MaryKate:

I was thinking about my schedule for the week while driving home last night, and I thought organization and scheduling would be a great topic to open up for discussion on this blog. I used to make schedules for myself only for schoolwork, which left the rest of my week “free” (which meant I napped or hung out with friends). There’s nothing wrong with that kind of schedule but I need a bit of structure and a little push to accomplish all that I can in one day; otherwise, it’s too easy for me to fall into “Oh, I can do this tomorrow.” Inevitably, “tomorrow” changes into next week or next month. I can put things off and I can convince myself that it’s okay, but there is something valuable in being beholden to myself. If I treated myself with the same respect with which I treat my boss or someone who pays me to complete a task, I would get a lot more accomplished!
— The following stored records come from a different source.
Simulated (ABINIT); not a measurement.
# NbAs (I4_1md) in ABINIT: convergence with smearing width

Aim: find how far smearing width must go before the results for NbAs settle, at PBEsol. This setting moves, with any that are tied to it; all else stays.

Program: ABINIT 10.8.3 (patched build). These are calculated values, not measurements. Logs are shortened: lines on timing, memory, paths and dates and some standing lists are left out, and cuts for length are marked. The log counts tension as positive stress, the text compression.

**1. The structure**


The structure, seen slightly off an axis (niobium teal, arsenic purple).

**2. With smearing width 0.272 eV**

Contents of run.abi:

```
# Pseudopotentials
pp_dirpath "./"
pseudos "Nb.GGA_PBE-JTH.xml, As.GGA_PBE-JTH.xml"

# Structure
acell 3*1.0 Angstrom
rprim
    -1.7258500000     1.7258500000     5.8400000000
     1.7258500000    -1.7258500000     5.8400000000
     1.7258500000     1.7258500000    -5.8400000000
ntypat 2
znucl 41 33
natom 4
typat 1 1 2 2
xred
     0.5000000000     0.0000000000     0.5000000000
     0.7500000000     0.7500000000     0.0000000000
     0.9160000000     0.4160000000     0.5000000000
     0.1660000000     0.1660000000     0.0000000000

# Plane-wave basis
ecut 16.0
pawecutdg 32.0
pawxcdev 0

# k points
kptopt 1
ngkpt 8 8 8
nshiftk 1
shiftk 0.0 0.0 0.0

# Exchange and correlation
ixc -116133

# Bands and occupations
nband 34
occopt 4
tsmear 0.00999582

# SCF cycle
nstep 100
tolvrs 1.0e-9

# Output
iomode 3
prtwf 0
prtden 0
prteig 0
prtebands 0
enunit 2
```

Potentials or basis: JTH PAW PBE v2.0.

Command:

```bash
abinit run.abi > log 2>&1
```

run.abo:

In order to realize what is important and what I want to accomplish in one day or one week, it is imperative to be organized. I always thought of myself as an organized person: I tend to be a bit obsessive about the way my pens and post-it notes are arranged on my desk and I have always lived and died by my planner. Obviously, that does not necessarily make me an organized person and I realized this fully when I started my job. An amazing amount of organizational skills and the ability to multi-task are required to do well in my position, and I am adapting each day. Recently, though, I have come to realize that maybe I haven’t been organized enough and also way too organized, both in equal measure. Let me explain. Since I graduated with my Masters, I’ve tried to keep a routine in my life and this was important especially when I was a jobseeker and picking up small, freelance jobs here and there. I had to get used to the fact that I was no longer a student and, in my mind, no longer allowed to lounge around at home with no direction as though I was on a break from classes. I had my future professional life on the line and a schedule had to be made to ensure that I spent a good part of my day networking and searching for job opportunities. The way that I used to organize myself, only by writing down when I had to go to work or when I had class, didn’t work for me anymore. I couldn’t stick to that specific, blocked-out time frame because I no longer had specific blocks of time set aside for work or job-searching. I had to become more organized in a different way. I had to realize that what I want to accomplish in a day doesn’t amount to just work; it includes time with family and friends, and time for myself, too.

In my mind, staying organized doesn’t just mean making a To-Do list and crossing off each task as it’s completed (though I think there’s value in that, too). It’s also about making more time for things that mean the most to you. I want to be healthy and productive, so waking up for work on time and eating breakfast as well as walking or going to the gym are major priorities for me. I want to do what I love, so I make time for writing this blog and doing other projects, as well as some down-time, like reading and listening to music. I want to keep in touch with family members and close friends, so I make sure to email or call my grandmother often, hang out with my cousin, and talk to close friends almost every day. Despite the fact that I have to make time for some of these activities in my busy life, I do not consider them to be chores; in fact, I find that looking at my plan for the week just reminds me that I will have time to do what I already love to do.

I think without this “organized schedule,” I could possibly just fall into a rut where I retreat within myself and go through the motions of my day. I think the difference between my new organized self and my old organized self is purpose. I want to engage with myself and with others, and in order to do that I have to seriously think about what I want to accomplish on a daily, weekly, and monthly basis.